Physical wounds may heal quickly but mental wounds don’t heal so easily. Moving to a different city and leaving your parents is really a daunting task, especially if you are a girl. While leaving your home, you carry a bag full of hopes, expectations, plans, promises, and blessings on your fragile shoulder. But when you stay away from your parents, you realize that life is much more challenging then you think. It's been 4 years since I've left my home but the last 2 months were atrocious. I've been through my lowest period. It all started when I got into a relationship. I stay in an independent flat. Initially, he was loving, caring, and what we had seemed like the epitome of love but after some time things changed and the situations and circumstances were not in my favour.
I don't know why he started doubting me for no reason. He told me to cut off all contact with my other male friends. And me, like an idiot did whatever he said.
It's truly said, shak ka koi ilaaj nahi. He proved it. He was insecure, and a lunatic. He couldn't see me talking to other guys. He would not allow to enjoy my own friend circle. And I was totally room ridden. Everything was so suffocating. I decided to move on, leaving him behind. So, I finally summoned up my guts, courage and thought of breaking up with him. But that night was one of the worst nights of my life. I went to him and I asked him to breakup. He was so heavily drunk that he started beating me up. He had beaten me so much that I was sure I won't be able to wake up the next morning. While he was beating me, I was crying badly, shouting for help but the door was closed so people couldn't hear my voice. He beat me until I was completely unconscious. The next morning when I woke up I was literally in a pool of my own blood. After this incident, he started torturing me mentally. I asked many people to help me, but this guy is a lunatic and has so much money and power, that no one did. Now it's his routine to get drunk and beat me like anything.
These wounds will heal but mental wounds won't. I still sleep with fear every night. I'm chanting the name of God all the time.

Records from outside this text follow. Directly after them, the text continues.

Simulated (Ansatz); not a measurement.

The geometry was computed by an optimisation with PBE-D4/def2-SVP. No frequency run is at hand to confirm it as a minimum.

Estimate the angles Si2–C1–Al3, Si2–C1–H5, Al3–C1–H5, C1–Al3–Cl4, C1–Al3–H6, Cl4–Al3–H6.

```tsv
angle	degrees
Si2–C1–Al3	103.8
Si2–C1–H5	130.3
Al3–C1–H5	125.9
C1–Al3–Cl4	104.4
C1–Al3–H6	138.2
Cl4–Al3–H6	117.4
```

I still don't know whether I'll be able to wake up in the morning or not. I tried my best, tried moving out of the city, taking help of my near and dear ones. But nothing really helped me. I've changed my place but he somehow managed to find me and then punish me for taking a step against him. It's undoubted that we live in a society where money and fame are bigger than a human right. Because he has money and power, he can live according to his terms and will. People will end up supporting him. People around me very well know that he is wrong, but nobody has the balls to even stand by my side. This is why in India I bet every girl has once upon a time regretted being a girl.